So, God gives them, in the situation of Jericho, a real encouragement. They actually do not fight for the city at all. They march around the city. They march around one day; they march around another. After six days, they march around on the seventh day, seven times, and then God causes the walls of that city to crumble down flat so the Israelites can just walk in over the rubble, come in and take captive the citizenry, and begin the conquest of the Promised Land.

B. Holy War

It is an incredible kind of war. God did the fighting for them; they did not do it themselves. In this connection, we observe that there are a number of ways in which the Israelites are entering into a battle, a series of battles, a war, or a series of wars, always from a different angle from which we might think soldiers would approach a battle from. That is, they are fighting what scholars call a “holy war.” This holy war is characterized by quite a number of special features. The Israelites actually do not get paid. They are all volunteer soldiers. This is different from what happens in most of the ancient world. In most warfare in the ancient world, people were allowed to take whatever they could gain. As they were successful in battle, they were able to get rich. Whatever they could carry off after they defeated their enemies, they could keep.

But the Israelites could not do that. They were allowed no pay; they were allowed no plunder. They could not take the spoils of war—that was all dedicated to God. They fight with only a volunteer army, no professional soldiers. They fight only for the taking and holding of the Promised Land, not for personal gain in any way. They fight as the Lord’s soldiers, as Yahweh’s soldiers, as God’s army. And accordingly, they cannot just decide when to go into battle. We see this in the book of Joshua. God tells them where to go and where to fight and what to do. It is at His behest that they fight; and furthermore, no particular political leader can tell them when to fight. Only one of God’s prophets can do that. In the case of Joshua, he is both a general and a prophet, so he is one to whom God can speak. But this is a special type of warfare, not the normal sort.
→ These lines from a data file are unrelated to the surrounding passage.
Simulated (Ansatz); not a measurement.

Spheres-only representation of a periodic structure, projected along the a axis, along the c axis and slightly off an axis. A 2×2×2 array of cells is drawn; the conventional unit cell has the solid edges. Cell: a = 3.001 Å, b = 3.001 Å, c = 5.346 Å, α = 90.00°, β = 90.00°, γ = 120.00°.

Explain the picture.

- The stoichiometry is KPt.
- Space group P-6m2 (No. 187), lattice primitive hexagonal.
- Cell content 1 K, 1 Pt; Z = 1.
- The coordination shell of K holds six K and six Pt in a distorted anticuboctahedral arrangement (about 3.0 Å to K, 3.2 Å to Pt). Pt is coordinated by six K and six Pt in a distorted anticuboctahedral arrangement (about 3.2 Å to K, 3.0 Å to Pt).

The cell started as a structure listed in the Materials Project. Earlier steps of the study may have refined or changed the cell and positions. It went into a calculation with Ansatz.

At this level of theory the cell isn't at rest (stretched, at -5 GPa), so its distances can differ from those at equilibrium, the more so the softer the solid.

It is especially important to note that it cannot be a warfare that they fight just anywhere or any time. They only fight at God’s call, only because they hear God’s voice through a prophet, and only for the taking and holding of the Promised Land. Finally, if they go into this kind of war and somebody violates these provisions, violates the provisions that they are not in it for themselves but are fighting as God’s army for Him—not for reward of any sort—then the violator becomes the enemy.

C. Ai

This leads to the story that takes place in chapter 7 of Joshua, right after the terrific success they had at Jericho—a wonderful miraculous delivery of a city into their hands. They then proceed to a little town called Ai. Ai in Hebrew means “ruin.” We expect that this is not much of a place. And yet, after they start to attack the little “ruin,” they are driven back, a number of them are killed, and we find Joshua on his face on the ground, saying, “Lord, what have you done? Have you brought us over the Jordan to kill us?”—because Joshua, of course, cannot figure out what is going on. It is supposed to be a holy war. It is supposed to be a special kind of process in which God does the fighting for His people, so that they always win; and here they have lost a battle against an inferior force, against a little ruined town. The answer is that some of the Israelites had been taking plunder during the attack on Jericho.

One of them is singled out as an example. In fact this story, sadly, is presumably intended by the writer of Joshua—whoever it was, we do not know—to be an indication of the kinds of things in general that the Israelites did that would keep them from a completely successful campaign in the Promised Land. Though Joshua did lead the troops at God’s behest through the central part of the country (and then headed further south and mopped up territories in the south and then went on to defeat a coalition of Canaanite kings in the north), the fact is that the Israelite conquest was only partial.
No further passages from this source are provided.